When to use ignore_index?

I noticed CrossEntropyLoss now has an ignore_index parameter, but I am not sure I understand what that means:

ignore_index (int, optional): Specifies a target value that is ignored
            and does not contribute to the input gradient. When size_average is
            True, the loss is averaged over non-ignored targets.

First of all, I know that CrossEntropyLoss takes a 1-dimensional array of targets:

Target: :math:`(N)` where each value is `0 <= targets[i] <= C-1`

So then I assume that ignore_index allows you to ignore one of the outputs in the loss calculation. I can imagine it’s useful to mask a whole bunch of outputs. Simply ignoring only one output node,what is the use-case of that?

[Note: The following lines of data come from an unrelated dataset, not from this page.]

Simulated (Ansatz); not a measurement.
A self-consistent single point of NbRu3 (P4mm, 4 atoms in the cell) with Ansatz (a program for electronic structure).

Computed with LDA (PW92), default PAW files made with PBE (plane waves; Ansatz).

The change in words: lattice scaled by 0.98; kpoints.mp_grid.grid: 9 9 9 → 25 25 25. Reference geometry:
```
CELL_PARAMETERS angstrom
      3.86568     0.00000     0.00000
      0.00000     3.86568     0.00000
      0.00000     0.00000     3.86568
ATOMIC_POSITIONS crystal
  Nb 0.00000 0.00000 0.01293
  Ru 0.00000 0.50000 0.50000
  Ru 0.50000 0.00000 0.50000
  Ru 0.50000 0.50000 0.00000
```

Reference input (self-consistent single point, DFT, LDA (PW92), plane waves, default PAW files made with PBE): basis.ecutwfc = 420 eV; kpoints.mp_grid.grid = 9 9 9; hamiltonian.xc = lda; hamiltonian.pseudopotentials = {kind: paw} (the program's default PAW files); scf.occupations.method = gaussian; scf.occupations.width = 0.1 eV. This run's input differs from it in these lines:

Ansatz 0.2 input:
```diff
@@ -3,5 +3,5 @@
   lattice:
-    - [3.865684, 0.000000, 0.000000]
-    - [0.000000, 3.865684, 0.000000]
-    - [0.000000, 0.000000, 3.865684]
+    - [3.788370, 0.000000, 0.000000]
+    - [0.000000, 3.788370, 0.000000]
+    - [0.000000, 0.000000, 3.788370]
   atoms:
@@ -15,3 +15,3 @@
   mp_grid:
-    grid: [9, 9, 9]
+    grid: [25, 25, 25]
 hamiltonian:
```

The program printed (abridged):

I probably misunderstood what ignore_index does or when do people use it?


This is used to mask a specific label.
For example, in semantic segmentation, we might have a -1 label that stands for “dont care”, meaning that whatever you predict in that region is not taken into account in the evaluation (because it can be ambiguous).
In this case, you would set the ignore_index to -1, so that those indices are not taken into account.


Thanks for the clarification!


I would like to know more. I am using the torchvision segmentation model from your repo. There, the ignore_index is set to 255.

If using a dataset that multiple classes to ignore during evaluation, say Cityscapes, I am manually using the training IDs and setting all those classes to 0 which is the same as the background class. How can I leverage the ignore_index ?


I am facing issue when using ignore index on cityscape dataset for semantic segmentation. There are 19 classes, and there is one extra ignore class. I used this ignore class as 255 and used same inside cross entropy loss. When I run the model with output number of classes=19, I get assertion error from cross entropy loss,
/pytorch/aten/src/THCUNN/SpatialClassNLLCriterion.cu:106: cunn_SpatialClassNLLCriterion_updateOutput_kernel: block: [3,0,0], thread: [743,0,0] Assertion t >= 0 && t < n_classes failed.
This error is sort of obvious because we need I am passing 255 label, but considering it is passed in ignore index I am assuming this error should not come. In case this is not how ignore index work can you tell how I can achieve the solution where I want to ignore 255 label and still have 19 classes inside model.

I cannot reproduce this issue with this small code snippet:

x = torch.randn(10, 19, requires_grad=True, device='cuda')
y = torch.randint(0, 19, (10,), device='cuda')
y[0] = 255

criterion = nn.CrossEntropyLoss(ignore_index=255)
loss = criterion(x, y)

Are you sure that the ignored index 255 is causing the issue and not another unexpected target index?

Hey ptr,
I have debugged it and you are right some other label was causing issue. Other label occured because I was using bilinear interpolation instead when I changed it to nearest the other labels were not appearing. Still although this question is not related to pytorch, I was checking if there is any label on numpy array as:
label[label>18] =255
This statement was not working for numpy array and worked in case of torch tensor which is little strange ig. But anyway thanks for the solution.

Good to hear it’s working now!
That’s indeed strange, as numpy should also be able to perform this check:

x = np.random.randint(0, 20, (100))
x[x > 10] = 255

Yah thats strange because it took me time to debug problem because of numpy statement only. Anyway thanks for your time.

What if I want several don’t care classes? for example in a time-series classification, where I have to feed in all the input, but not everything should contribute a gradient, and there are several classes.

In that case you could change the targets to use the same “ignore index” and could then pass this index to the criterion so that it’ll be ignored.